The client, referred to as Mrs T, was advised to remortgage in 2007 when she had an interest-only mortgage of around £45,000 on a variable interest rate of 5.79 per cent.

At the time, she wanted to raise £3,500 for home improvements, and consolidate her credit card debt into the mortgage which had an outstanding balance of £1,620. Her monthly income was £1,430, leaving her with a disposable income of £210.

L&G advised her to take out an interest-only mortgage of approximately £59,000 over an 18-year term at a rate of 5.75 per cent fixed for two years. She paid various fees and had to pay an early repayment charge (ERC) on her existing mortgage of around £1,400.

She was also advised to take out a single premium PPI policy and pay for a will pack, both of which were added to the mortgage.

In 2016, Mrs T complained to L&G as she said the inclusion of the PPI and the will “adversely” affected the advice.
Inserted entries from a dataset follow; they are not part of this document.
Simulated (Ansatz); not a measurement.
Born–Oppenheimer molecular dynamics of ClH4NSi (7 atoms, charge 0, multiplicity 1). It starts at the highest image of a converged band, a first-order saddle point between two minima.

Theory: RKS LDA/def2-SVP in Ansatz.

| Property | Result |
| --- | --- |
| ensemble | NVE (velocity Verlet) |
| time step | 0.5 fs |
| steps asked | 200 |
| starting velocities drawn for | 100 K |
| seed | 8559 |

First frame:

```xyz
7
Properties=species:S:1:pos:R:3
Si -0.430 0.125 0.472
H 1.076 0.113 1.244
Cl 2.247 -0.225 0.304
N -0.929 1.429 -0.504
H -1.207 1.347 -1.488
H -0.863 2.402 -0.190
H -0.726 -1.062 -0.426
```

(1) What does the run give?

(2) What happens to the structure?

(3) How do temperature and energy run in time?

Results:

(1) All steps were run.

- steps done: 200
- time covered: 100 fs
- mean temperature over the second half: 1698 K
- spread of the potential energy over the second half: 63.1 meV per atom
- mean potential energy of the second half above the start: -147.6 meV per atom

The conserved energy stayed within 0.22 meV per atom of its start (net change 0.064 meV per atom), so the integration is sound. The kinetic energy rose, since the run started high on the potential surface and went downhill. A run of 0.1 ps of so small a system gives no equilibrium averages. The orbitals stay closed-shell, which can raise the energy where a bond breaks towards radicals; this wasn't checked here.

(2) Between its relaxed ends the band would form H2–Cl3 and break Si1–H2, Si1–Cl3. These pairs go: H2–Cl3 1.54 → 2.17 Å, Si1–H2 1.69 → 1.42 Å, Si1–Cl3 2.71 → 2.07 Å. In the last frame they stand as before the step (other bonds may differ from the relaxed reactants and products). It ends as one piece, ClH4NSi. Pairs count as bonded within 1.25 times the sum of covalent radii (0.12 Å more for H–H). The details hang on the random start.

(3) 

L&G agreed that the sale of the PPI was not suitable and said while the recommendation of the will was suitable as she had a dependent child and no existing will, it agreed that funding it through her mortgage was not.

 

Cost £4,000 to borrow £5,000

As a result, L&G refunded the client the mortgage interest on the wills package for the duration of the mortgage term, amounting to £46.92. It also offered her £150 for the inconvenience caused.

Although the investigator was satisfied with this outcome, Mrs T was not, resulting in the complaint being referred to ombudsman Alison Cribbs.

Cribbs ruled that the advice to remortgage was not suitable as although Mrs T raised the capital she needed, the £1,400 ERC and £2,800 in fees and costs resulted in Mrs T paying £4,000 to borrow just over £5,000.

The ombudsman found this was “disproportionate” and said there was no evidence the adviser considered alternative means to raise the money.

As well as the refunds and compensation, L&G has been ordered to repay the mortgage interest accrued on the charges, fees and commissions and make a partial payment for the debt consolidation.

Furthermore, L&G was ordered to pay any ERCs incurred if Mrs T wished to use all or some of the refund and compensation money towards her mortgage loan.

Mortgage Solutions has contacted Legal & General for its response to the ruling.